Last week I posted about a great javascript validation library. However, prior to even knowing about it I had often used javascript regular expressions to validate form data for format before passing it on. One of my regular expressions was designed to test for the proper formatting of phone numbers and it was almost perfect for my needs.

Well, except for one major bug that let pretty much any garbage pass.

Now, I also tested somewhat on the server side as well so it handling’t really caused me a data problem but the possibility was there. The funny thing is this regEx and so many others like it on the net have been in use for years and almost all that I have seen have the same problem.

I know a lot of them do because when I first needed one I found it on the net (before I knew anything at all about how to build my own regEx). Then later when I needed it to be more capable I found others and snipped clipped and pasted together many to get the one I needed. All of them have the same problem though and that is they let arbitrary characters in at the beginning of the string.

So, if your regex is supposed to limit to a number format of xxx-xxx-xxxx where the area code is optional and you write: (\d{3})?\d{3}\-\d{4}$

You might think you’re ok. But, you’re not. Sure, this will stop you from doing some things but it isn’t foolproof.

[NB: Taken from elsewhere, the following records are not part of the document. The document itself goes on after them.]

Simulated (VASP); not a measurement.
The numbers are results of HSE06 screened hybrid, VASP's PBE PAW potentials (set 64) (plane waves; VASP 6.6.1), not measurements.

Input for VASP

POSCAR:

you need to change it to: ^(\d{3})?\d{3}\-\d{4}$

Notice, I added the ^ which means “match start of string” Without that you can enter pretty much whatever you want before your valid phone number pattern and still get it to pass the validation routine that should have cut it out. Note also that you can’t use the optional \A regEx anchor instead of the ^ as it will not work. That little caveat caused me some issues.

So instead of only allowing: 304-525-5555 or 525-5555 it also allows: falsdfjoij304-525-5555 fjsadkqlfjdsa525-5555

not really what you want is it? Anyway, here is my final regular expression for phone number validation. I did this a bit differently than I normally would so I could really explain each part of the regEx. Normally I would just build the regEX and be done with it.

function isValidPhoneNumber(s){
var pat = "^";
var exp;
// BEGIN THE ARA CODE GROUPING
pat = pat + "(";
// OPTIONAL OPENING (
pat = pat + "\\\\(?";
// 3 DIGIT AREA CODE
pat = pat + "\\\d{3}";
// OPTIONAL CLOSING )
pat = pat + "\\\\)?";
// OPTIONAL DASH OR SPACE BETWEEN AREA CODE AND PREFIX
pat = pat + "(\\\\-| )?";
// END THE AREA CODE GROUPING
pat = pat + ")?";
// PREFIX
pat = pat + "\\\d{3}";
//OPTIONAL DASH OR SPACE BETWEEN PREFIX AND SUFFIX
pat = pat + "(\\\\-| )?";
// SUFFIX
pat = pat + "\\\d{4}";
// OPTIONAL SPACE
pat = pat + "\\\s?";
// OPTIONAL EXTENSION ID - xt, ext, x, space, or dash
pat = pat + "(\\\\-|x|X|ext|EXT|ex|EX| )?";
// OPTIONAL SPACE
pat = pat + "\\\s?";
// OPTIONAL EXTENSION UP TO 6 NUMBERS
pat = pat + "\\\d{0,6}?";
// END OF INPUT
pat = pat + "$";
exp = new RegExp(pat);
return exp.test(s);
}

Comments

Bill

Thanks, while I am definatly not a master of them I am pretty comfortable - however I will take your advice to heart and not be very trusting of others RegExs.

I guess that was the point of my post in some ways. Nearly every phone number validation RegEx I found online (i even searched for more again yesterday while posting this) have the same problem of the missing ^ (match start of string).

The phone number regex I was using has been in place for quite a while and it never revealed its problem until this week when a user tried to put a / in between the areacode and phone number prefix - and it was accepted.

I’ll give the book you suggested a look. I have also thought of getting Forta’s (RegEx’s in Ten Minutes) just as a handy desk reference.

I think this would be a good place for a javascript unit test library.

gus

Regular Expressions can be daunting to learn, but are well worth the effort. Without a solid understanding of regular expressions you should be very skeptical of any regex you find online.

My general rule of thumb with any code I find online is… if I don’t understand it, I don’t use it.

I highly recommend the O’Reilly book “Mastering Regular Expressions”. It’s not an easy read, but well worth the effort.